If you ask any swimmer, they usually have been in the sport for a double-digit number of years.

For me, it's 12.

I started swimming in elementary school and it was in middle school that we became exclusive. It was the only sport I did and it happened year round. Needless to say, it became my whole identity — I honestly don't know what my hair looks like without the chlorine damage.

But within the next two weeks, Katie the swimmer with cease to exist. I'll carry the lessons the sport has taught me alongside me for the rest of my life; but the early mornings, the seemingly endless workouts and the camaraderie of the team are coming to a close.

And all I can think is "How did this happen?"

I spent my senior year counting down the Sunday's until I finished, but what I failed to do was cherish the time I had left. And because I wished the time away — I wished away the good times; the times where it was beautiful and fun. But I sit here with two weeks left, reminiscing on my career with nothing but gratitude.

There were many times I wanted to quit and weeks that I just wanted to fast forward. But these next 2 weeks I just want to slow down.

I've started to slow down my walk alongside pool, taking in every detail of the building that I look at with misery.

I've started to see my teammates in a new way, looking at them with love and gratitude in a new way.

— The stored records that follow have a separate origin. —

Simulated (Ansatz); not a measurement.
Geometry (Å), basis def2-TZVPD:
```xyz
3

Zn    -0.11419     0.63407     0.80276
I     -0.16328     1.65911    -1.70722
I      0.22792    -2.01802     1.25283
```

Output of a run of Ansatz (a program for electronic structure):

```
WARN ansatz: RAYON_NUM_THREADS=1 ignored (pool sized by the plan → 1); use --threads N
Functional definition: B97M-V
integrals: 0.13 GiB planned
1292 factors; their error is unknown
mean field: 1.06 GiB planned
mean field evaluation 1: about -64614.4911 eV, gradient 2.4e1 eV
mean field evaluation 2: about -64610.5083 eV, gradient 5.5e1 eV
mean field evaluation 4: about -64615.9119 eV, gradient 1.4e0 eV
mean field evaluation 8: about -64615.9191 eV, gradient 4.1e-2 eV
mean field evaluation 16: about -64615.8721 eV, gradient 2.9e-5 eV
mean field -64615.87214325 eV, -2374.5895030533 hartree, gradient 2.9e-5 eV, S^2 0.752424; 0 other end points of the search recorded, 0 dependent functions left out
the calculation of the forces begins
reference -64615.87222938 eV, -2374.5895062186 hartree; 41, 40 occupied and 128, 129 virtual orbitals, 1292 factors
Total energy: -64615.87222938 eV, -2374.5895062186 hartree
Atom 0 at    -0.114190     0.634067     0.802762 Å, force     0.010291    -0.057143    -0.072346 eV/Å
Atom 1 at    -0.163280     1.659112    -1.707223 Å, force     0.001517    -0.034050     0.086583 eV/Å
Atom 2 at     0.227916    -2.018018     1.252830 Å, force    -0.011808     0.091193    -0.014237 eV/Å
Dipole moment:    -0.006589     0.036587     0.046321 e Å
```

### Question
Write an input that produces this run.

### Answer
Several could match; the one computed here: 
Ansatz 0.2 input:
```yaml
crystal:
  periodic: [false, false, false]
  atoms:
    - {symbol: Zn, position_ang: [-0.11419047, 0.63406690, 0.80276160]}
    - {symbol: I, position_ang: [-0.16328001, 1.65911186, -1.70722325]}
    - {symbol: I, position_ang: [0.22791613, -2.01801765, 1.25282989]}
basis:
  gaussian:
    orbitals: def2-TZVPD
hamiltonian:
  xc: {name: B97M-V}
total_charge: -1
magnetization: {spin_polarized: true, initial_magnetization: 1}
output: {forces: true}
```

and cherishing the advice from my coaches — because I know that they are approaching me with love and interest.

So instead of feeling sadness as my time as an athlete comes to an end, I'm approaching this time with gratitude. College swimming has brought me the best friends I could have ever made, made me take more naps than I can count and has put me to bed before 9 p.m. on Saturday nights — but I wouldn't trade this experience for the world.